Making the Movies Behave

It began with a kiss. To be precise, The Kiss: a brief Edison film of a man and woman cuddling, talking and eventually kissing. For two seconds. It’s a brief, silent, grainy scene of innocence, but it outraged some Americans in its day and inspired a small but determined group who continually denounced movies. The motion-picture industry learned to ignore their outrage. They became so good at ignoring them they didn’t hear a rising chorus of outrage from mainstream America.

To be fair, the motion-picture industry had a troubled childhood. It entered this world without parents: an unplanned birth of opportunity, it grew up wild, guided by little else than the need to make a buck. Oh, a few noble souls tried making an art out of motion picture. But for every D. W. Griffith who wanted to give it the legitimacy of the stage, there were scores of amateurs who relied on sex, violence, and cheesy melodrama to make their movies profitable. They could make a reliable profit with cheap humor, pointless nudity, fantastic fistfights, threadbare plots with scheming orientals, rapacious black men, conniving Jews, and brainless women: movies used every element that guided burlesque and killed vaudeville.

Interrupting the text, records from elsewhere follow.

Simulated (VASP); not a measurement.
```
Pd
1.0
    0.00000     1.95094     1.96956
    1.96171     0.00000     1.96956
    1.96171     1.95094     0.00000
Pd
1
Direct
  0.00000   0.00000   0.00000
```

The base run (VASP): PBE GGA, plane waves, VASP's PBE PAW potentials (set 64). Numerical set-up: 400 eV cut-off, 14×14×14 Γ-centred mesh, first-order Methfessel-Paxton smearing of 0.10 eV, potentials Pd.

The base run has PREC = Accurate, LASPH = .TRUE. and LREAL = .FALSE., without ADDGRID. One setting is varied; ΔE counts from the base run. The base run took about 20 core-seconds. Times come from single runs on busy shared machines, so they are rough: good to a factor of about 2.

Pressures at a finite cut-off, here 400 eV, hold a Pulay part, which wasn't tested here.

Public outcry grew so loud that New York City established a Review Board in 1915 to select which movies could be shown in public theaters. Other cities and states followed their example. By 1930, one third of American movie audiences were watching only the movies these boards approved or had edited.

The Review Boards made little impact on the industry. But when the press played up several scandals in the industry, it began affecting ticket sales. Suddenly Hollywood was listening. It hired Will Hays, a former bagman for the Teapot Dome gang, to write a code that defined what could and could not be shown in movies.

But as J.P. McEvoy wrote in 1938:

the Do’s and Don’ts handed down from a California mountaintop were no more effective than their illustrious predecessors, handed down from Mt. Sinai. The Do’s and Don’ts admitted of too many interpretations, and there was no final authority with punitive powers. Hays could advise, protest and threaten; but after all he was only an employee, and the boss could always get another boy. It was the League of Nations all over again; there was a policy, to be sure, but no police.” [The Back Of Me Hand To You” Dec. 24, 1938]

The Hays code had become so powerless by 1934 that MGM could release Tarzan and His Mate which showed three minutes of nude swimming by Johnny Weismuller and Maureen O’Sullivan. If the scene would get an “R” rating today, imagine how scandalous it must have seemed 65 years ago. (If you look up the video on the internet, be advised it is Not Safe For Work.)

That same year, the Catholic Church in America came up with something more effective than the Hays code. It formed the Legion of Decency to review motion pictures. It didn’t use the courts or police, and it didn’t appeal to movie producers. Instead it went directly, and powerfully, to the consumer by forbidding any Catholic to attend the movies they condemned.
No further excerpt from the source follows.